Chapter 4. Building Our Own Spin Lock

Locking a regular mutex (see "Locking: Mutexes and RwLocks" in Chapter 1) will put your thread to sleep when the mutex is already locked. This avoids wasting resources while waiting for the lock to be released. If a lock is only ever held for very brief moments and the threads locking it can run in parallel on different processor cores, it might be better for the threads to repeatedly try to lock it without actually going to sleep.

A spin lock is a mutex that does exactly that. Attempting to lock an already locked mutex will result in busy-looping or spinning: repeatedly trying over and over again until it finally succeeds. This can waste processor cycles, but can sometimes result in lower latency when locking.

Many real-world implementations of mutexes, including std::sync::Mutex on some platforms, briefly behave like a spin lock before asking the operating system to put a thread to sleep. This is an attempt to combine the best of both worlds, although it depends entirely on the specific use case whether this behavior is beneficial or not.

In this chapter, we’ll build our own SpinLock type, applying what we’ve learned in Chapters 2 and 3, and see how we can use Rust’s type system to provide a safe and useful interface to the user of our SpinLock.

A Minimal Implementation

Let’s implement such a spin lock from scratch.

The most minimal version is pretty simple, as follows:

pub struct SpinLock {
    locked: AtomicBool,
}

All we need is a single boolean that indicates whether it is locked or not. We use an atomic boolean, since we want more than one thread to be able to interact with it simultaneously.

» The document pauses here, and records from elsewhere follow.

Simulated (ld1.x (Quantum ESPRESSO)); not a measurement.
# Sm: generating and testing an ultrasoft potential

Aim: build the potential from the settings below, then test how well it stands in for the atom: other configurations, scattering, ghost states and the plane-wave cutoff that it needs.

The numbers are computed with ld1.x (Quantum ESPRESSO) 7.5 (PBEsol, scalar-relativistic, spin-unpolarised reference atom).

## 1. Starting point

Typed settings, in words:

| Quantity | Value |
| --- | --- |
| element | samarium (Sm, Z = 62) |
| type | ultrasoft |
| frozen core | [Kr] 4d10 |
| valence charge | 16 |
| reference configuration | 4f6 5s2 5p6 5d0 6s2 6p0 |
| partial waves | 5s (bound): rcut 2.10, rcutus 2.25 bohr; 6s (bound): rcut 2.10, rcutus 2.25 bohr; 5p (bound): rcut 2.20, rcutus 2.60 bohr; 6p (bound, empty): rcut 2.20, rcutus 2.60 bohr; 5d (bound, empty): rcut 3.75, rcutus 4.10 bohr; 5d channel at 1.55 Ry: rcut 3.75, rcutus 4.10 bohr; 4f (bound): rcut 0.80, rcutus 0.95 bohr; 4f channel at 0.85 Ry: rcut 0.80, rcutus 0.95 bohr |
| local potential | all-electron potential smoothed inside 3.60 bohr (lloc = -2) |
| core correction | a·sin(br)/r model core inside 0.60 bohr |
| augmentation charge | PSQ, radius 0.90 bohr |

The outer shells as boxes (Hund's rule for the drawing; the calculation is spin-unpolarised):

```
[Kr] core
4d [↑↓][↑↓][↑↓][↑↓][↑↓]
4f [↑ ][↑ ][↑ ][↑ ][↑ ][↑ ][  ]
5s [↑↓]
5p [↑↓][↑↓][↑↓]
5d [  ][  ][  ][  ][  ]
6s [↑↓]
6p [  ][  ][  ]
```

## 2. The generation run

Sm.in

Then all we need is a constructor function, and the lock and unlock methods:

impl SpinLock {
    pub const fn new() -> Self {
        Self { locked: AtomicBool::new(false) }
    }

    pub fn lock(&self) {
        while self.locked.swap(true, Acquire) {
            std::hint::spin_loop();
        }
    }

    pub fn unlock(&self) {
        self.locked.store(false, Release);
    }
}

The locked boolean starts at false, the lock swaps that for true and keeps trying if it was already true, and the unlock method just sets it back to false.

Instead of using a swap operation, we could also have used a compare-and-exchange operation to atomically check if the boolean is false and set it to true if that’s the case:

    while self.locked.compare_exchange_weak(
            false, true, Acquire, Relaxed).is_err()

It’s a bit more verbose, but depending on your tastes this might be easier to follow, as it more clearly captures the concept of an operation that can fail or succeed. It might also result in slightly different instructions, however, as we’ll see in Chapter 7.

Within the while loop, we use a spin loop hint, which tells the processor that we’re spinning while waiting for something to change. On most major platforms, this hint results in a special instruction that causes the processor core to optimize its behavior for such a situation. For example, it might temporarily slow down or prioritize other useful things it can do. Unlike blocking operations such as thread::sleep or thread::park, however, a spin loop hint does not cause the operating system to be called to put your thread to sleep in favor of another thread.

In general, it’s a good idea to include such a hint in a spin loop. Depending on the situation, it might even be good to execute this hint several times before attempting to access the atomic variable again. If you care about the last few nanoseconds of performance and want to find the optimal strategy, you’ll have to benchmark your specific use case. Unfortunately, the conclusions of such benchmarks can be highly dependent on the hardware, as we’ll see in Chapter 7.

We use acquire and release memory ordering to make sure that every unlock() call establishes a happens-before relationship with the lock() calls that follow. In other words, to make sure that after locking it, we can safely assume that whatever happened during the last time it was locked has already happened. This is the most classic use case of acquire and release ordering: acquiring and releasing a lock.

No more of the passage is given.